The key to improving your photography is to go out with the camera, relax, take your time and go through the picture taking process:
1. Find a location.
2. Choose your subject and how it is lit. Decide on your angle of lighting.
3. Decide which lens you will use i.e. select your focal length which controls field of view and perspective (the relative size of objects and how far apart they appear to be).
4. Use Aperture Priority mode and choose your aperture which controls depth of field. A small F stop number is a wide aperture which results in a shallow depth of field which isolates your subject against an out of focus foreground and background
5. Roughly compose your picture and see what shutter speed your camera is giving you. Remember how your point of view (POV) changes the dynamic of your picture. Getting down at the same level is often a good idea.

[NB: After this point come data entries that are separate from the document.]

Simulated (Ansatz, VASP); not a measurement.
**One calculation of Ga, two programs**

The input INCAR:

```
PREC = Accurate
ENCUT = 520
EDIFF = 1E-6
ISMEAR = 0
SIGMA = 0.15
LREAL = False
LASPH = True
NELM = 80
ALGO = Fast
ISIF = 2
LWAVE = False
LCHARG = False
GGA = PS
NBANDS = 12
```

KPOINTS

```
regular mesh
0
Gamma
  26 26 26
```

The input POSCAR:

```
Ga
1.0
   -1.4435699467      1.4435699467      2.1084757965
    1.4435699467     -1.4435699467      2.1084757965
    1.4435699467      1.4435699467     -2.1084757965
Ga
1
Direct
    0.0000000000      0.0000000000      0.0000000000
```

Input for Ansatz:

6. Increase your ISO if you need a faster shutter speed (make sure you set your ISO back to its lowest setting before each new subject). Higher ISOs result in noisier pictures.
7. Take a test shot and look at the overview screen, highlight warning screen and histogram. Decide which part of your scene is the brightest and position this at the best point in your histogram (bar graph). Is there is a white this should be represented in the last columns on the right of the histogram.
8. Use exposure exposition to adjust your exposure if required.
9. Work on the composition remembering that you are “Writing with Light”. Understand your scene from how your eyes and brain are reading it.
10. Take a step back and consider other ways in which your subject could be captured by changing your POV, lighting, focal length, aperture and shutter speed.